F1 cars set for major overhaul

Smaller wings, specially-shaped underfloors designed to generate downforce underneath the car and 35 per cent less fuel being used are just a few of the radical changes that F1 cars will undergo in the next few years, according to a report.

In an exclusive, BBC Sport's Mark Benson claims that the Formula One's bosses are keen to make the sport more exciting and efficient by the 2013 season and engineers Patrick Head and Rory Byrne have come up with potential design changes.

According to the report, cars will much sport smaller front and rear wings in two years' time while 'far greater proportion of the total downforce of the cars will be created by the underfloor, compared to the wings'.

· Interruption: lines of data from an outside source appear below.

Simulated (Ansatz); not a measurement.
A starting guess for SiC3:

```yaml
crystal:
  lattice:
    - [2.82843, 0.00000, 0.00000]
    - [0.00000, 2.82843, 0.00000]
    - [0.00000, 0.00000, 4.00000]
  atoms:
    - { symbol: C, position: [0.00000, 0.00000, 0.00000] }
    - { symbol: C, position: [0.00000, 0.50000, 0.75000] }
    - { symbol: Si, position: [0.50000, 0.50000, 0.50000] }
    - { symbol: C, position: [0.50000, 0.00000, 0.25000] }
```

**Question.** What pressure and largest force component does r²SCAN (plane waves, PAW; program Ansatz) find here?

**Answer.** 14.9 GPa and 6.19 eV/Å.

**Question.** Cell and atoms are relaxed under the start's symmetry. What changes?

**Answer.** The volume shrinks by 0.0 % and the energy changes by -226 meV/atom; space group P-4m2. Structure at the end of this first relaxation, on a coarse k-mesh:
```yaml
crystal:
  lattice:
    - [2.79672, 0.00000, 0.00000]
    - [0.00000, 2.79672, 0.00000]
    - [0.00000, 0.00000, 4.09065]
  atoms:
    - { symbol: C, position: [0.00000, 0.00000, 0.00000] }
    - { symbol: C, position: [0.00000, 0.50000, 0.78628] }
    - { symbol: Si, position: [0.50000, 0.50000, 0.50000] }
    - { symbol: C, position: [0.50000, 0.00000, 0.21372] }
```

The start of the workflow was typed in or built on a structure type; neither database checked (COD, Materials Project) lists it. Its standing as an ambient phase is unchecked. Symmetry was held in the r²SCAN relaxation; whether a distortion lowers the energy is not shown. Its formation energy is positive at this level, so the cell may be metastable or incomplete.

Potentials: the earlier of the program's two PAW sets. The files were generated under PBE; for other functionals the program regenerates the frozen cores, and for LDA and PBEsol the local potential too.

Other changes will see 'the average proportion of a lap that a driver is able to spend on full throttle be cut from 70% in 2010 to 50% in 2013' but 'tires will remain large and chunky to ensure cornering speeds remain high'.

One of the most interesting changes though will be the reduction in the amount of total downforce created by the car as 'the underfloor of the cars will be shaped along its length to generate downforce for the first time since the 1982 season'.

"We are only going to have roughly 65% of the amount of fuel and a [limited] fuel [flow] rate – that was a given," Head told BBC Sport.

"We were just told 'That's what it will be, you've got to come up with a car spec that is not going to be more than five seconds a lap slower than a current F1 car'.

"So some circuit simulation was done by Rory at Ferrari and when we'd come up with some numbers in terms of drag and downforce it was then to try to come up with a geometry of a car that could try to achieve that."